Due to it being my birthday month, I currently have coupons to every store from which I buy clothing, even places I shop at only sporadically. (It has become nearly impossible to shop at a store with any regularity and not feel compelled to open an account.) I want to examine the fascinating psychology of how some people react to thinking they have been offered a special deal that they must take advantage of now or never. Macy’s wants to give me twenty percent off ANYTHING, on any day I choose!
They want you to feel like you are wasting a chance to be savvy and shop at the right time. Let’s talk math here.
Let’s say I was to use the coupon and buy an 80 dollar shirt. Then I’d save 16 dollars on that shirt with the coupon. Imagining this, I then see the coupon as a potential 16 dollar bill that is going to disintegrate in a few weeks if I do not use it. But if there is nothing I need at the moment, then buying the shirt would set me back 64 dollars plus tax. The department stores sending the coupons are gambling that I am desperate to pay the 64 dollars in order to “save” the other 16. It makes no logical sense when I spell it out, but I think this is exactly the reasoning that leads me to carry the cards around until they expire, even if I need nothing at the time.

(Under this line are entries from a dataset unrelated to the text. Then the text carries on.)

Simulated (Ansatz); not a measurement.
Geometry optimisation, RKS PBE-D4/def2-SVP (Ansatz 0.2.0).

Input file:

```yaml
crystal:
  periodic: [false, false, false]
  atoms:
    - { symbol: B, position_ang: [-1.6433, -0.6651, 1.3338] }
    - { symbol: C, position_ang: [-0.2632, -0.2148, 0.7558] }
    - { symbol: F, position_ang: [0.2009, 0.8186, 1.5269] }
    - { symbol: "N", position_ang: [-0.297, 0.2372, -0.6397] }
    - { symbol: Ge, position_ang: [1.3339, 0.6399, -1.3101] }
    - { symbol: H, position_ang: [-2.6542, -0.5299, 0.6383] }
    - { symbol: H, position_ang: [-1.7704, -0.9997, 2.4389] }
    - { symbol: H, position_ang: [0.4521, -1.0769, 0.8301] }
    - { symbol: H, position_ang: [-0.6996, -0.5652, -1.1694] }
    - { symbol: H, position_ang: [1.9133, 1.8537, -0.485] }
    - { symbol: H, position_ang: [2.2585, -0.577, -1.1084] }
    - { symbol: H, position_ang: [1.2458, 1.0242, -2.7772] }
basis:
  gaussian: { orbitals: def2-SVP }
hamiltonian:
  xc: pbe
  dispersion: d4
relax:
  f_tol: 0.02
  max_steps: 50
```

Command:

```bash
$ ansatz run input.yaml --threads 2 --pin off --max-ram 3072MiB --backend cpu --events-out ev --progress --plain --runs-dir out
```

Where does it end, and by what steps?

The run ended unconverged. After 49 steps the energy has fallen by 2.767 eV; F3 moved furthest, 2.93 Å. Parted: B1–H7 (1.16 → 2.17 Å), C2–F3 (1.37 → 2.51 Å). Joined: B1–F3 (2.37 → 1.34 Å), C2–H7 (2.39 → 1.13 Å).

I believe that gambling can set off similar psychological cues in one’s mind. If I put $5 into a slot machine, it is pretty much immediately gone. But if I spend another $5, I may be able to get the initial one back. Even if the odds are low that I will win, it is an attempt to rationalize the cognitive dissonance of having spent money for no reason or reward.
We perceive money – our money – frozen and inaccessible unless we spend even more money to “rescue” it. Since we are immersed in advertising from birth, people are hard wired to “get a good deal” or “beat the system.” But unless you wanted or needed an item before seeing the coupon or members-only discount, buying it only goes to demonstrate that the house always wins.